On 2021/08/26 11:42, Martin K. Petersen wrote: > > Damien, > >> Re-ping ? Anything against this series ? Can we get it queued for 5.15 ? > > Wrt. the choice of 'crange': > > https://lore.kernel.org/linux-fsdevel/CAHk-=wiZ=wwa4oAA0y=Kztafgp0n+BDTEV6ybLoH2nvLBeJBLA@mail.gmail.com/ Yes, I have been reading this thread. Very good one. > > I share Linus' sentiment. > > I really think 'crange' is a horribly non-descriptive name compared to > logical_block_size, max_sectors_kb, discard_max_bytes, and the other > things we export. > > In addition, the recently posted copy offload patches also used > 'crange', in that context to describe a 'copy range'. Yes, saw that too. > Anyway. Just my opinion. Thanks for sharing. I am not super happy with the name either. I used this one as the least worst of possibilities I thought of. seek_range/srange ? -> that is very HDD centric and as we can reuse this for things like dm-linear on top of SSDs, that does not really work. I would prefer something that convey the idea of "parallel command execution", since this is the main point of the interface. prange ? cdm_range ? req_range ? Naming is really hard... > Jens: Feel free to add my Acked-by: to the sd pieces. My SCSI discovery > rework won't make 5.15. >
Damien, > I am not super happy with the name either. I used this one as the > least worst of possibilities I thought of. seek_range/srange ? -> > that is very HDD centric and as we can reuse this for things like > dm-linear on top of SSDs, that does not really work. I would prefer > something that convey the idea of "parallel command execution", since > this is the main point of the interface. prange ? cdm_range ? > req_range ? How about independent_access_range? That doesn't imply head positioning and can also be used to describe a fault domain. And it is less disk-centric than concurrent_positioning_range. I concur that those names are a bit unwieldy but at least they are somewhat descriptive. I consulted the thesaurus and didn't really like the other options (discrete, disjoint, separate, etc.). I think 'independent' is more accurate for this and better than 'concurrent' and 'parallel'.

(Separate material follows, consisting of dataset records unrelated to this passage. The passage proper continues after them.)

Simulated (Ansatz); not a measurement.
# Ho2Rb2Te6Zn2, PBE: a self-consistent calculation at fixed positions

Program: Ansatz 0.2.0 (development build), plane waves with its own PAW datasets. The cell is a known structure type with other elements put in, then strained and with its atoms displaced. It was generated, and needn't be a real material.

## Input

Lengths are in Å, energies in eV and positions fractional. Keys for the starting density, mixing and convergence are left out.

On 2021/08/26 12:43, Martin K. Petersen wrote: > > Damien, > >> I am not super happy with the name either. I used this one as the >> least worst of possibilities I thought of. seek_range/srange ? -> >> that is very HDD centric and as we can reuse this for things like >> dm-linear on top of SSDs, that does not really work. I would prefer >> something that convey the idea of "parallel command execution", since >> this is the main point of the interface. prange ? cdm_range ? >> req_range ? > > How about independent_access_range? That doesn't imply head positioning > and can also be used to describe a fault domain. And it is less > disk-centric than concurrent_positioning_range. I like it, but a bit long-ish. Do you think shortening to access_range would be acceptable ? we would have: /sys/block/XYZ/queue/access_ranges/... and struct blk_access_range { ... sector_t sector; sector_t nr_sectors; } struct blk_access_range *arange; Adding independent does make everything even more obvious, but names become rather long. Not an issue for the sysfs directory I think, but struct blk_independent_access_range { ... sector_t sector; sector_t nr_sectors; } is rather a long struct name. Shortening independent to "ind" could very easily be confused with "indirection", so that is not an option. And "iaccess" is obscure... > > I concur that those names are a bit unwieldy but at least they are > somewhat descriptive. > > I consulted the thesaurus and didn't really like the other options > (discrete, disjoint, separate, etc.). I think 'independent' is more > accurate for this and better than 'concurrent' and 'parallel'. >
On 8/26/21 5:50 AM, Damien Le Moal wrote: > On 2021/08/26 12:43, Martin K. Petersen wrote: >> >> Damien, >> >>> I am not super happy with the name either. I used this one as the >>> least worst of possibilities I thought of. seek_range/srange ? -> >>> that is very HDD centric and as we can reuse this for things like >>> dm-linear on top of SSDs, that does not really work. I would prefer >>> something that convey the idea of "parallel command execution", since >>> this is the main point of the interface. prange ? cdm_range ? >>> req_range ? >> >> How about independent_access_range? That doesn't imply head positioning >> and can also be used to describe a fault domain. And it is less >> disk-centric than concurrent_positioning_range. > > I like it, but a bit long-ish. Do you think shortening to access_range would be > acceptable ? > > we would have: > > /sys/block/XYZ/queue/access_ranges/... > > and > > struct blk_access_range { > ... > sector_t sector; > sector_t nr_sectors; > } > > struct blk_access_range *arange; > > Adding independent does make everything even more obvious, but names become > rather long. Not an issue for the sysfs directory I think, but > > struct blk_independent_access_range { > ... > sector_t sector; > sector_t nr_sectors; > } > > is rather a long struct name. Shortening independent to "ind" could very easily > be confused with "indirection", so that is not an option. And "iaccess" is > obscure... > I'd vote for access_range. Cheers, Hannes
Damien, > I like it, but a bit long-ish. Do you think shortening to access_range > would be acceptable ? But doesn't 'access_range' imply that there are ranges that you can't access? I think 'independent' is more important and 'access' is just a clarification. > Adding independent does make everything even more obvious, but names become > rather long. Not an issue for the sysfs directory I think, but I do think it's important that the sysfs directory in particular is the full thing. It's a user-visible interface. If the internal interfaces have a shorthand I guess that's OK. > struct blk_independent_access_range { > ... > sector_t sector; > sector_t nr_sectors; > } > > is rather a long struct name. True, but presumably you'd do: struct blk_independent_access_range *iar; in a variable declaration and be done with it. So I don't think the type is a big deal. Where it becomes unwieldy is: blk_rq_independent_access_range_frobnicate(); Anyway. Running out of ideas. autonomous_range? sequestered_range?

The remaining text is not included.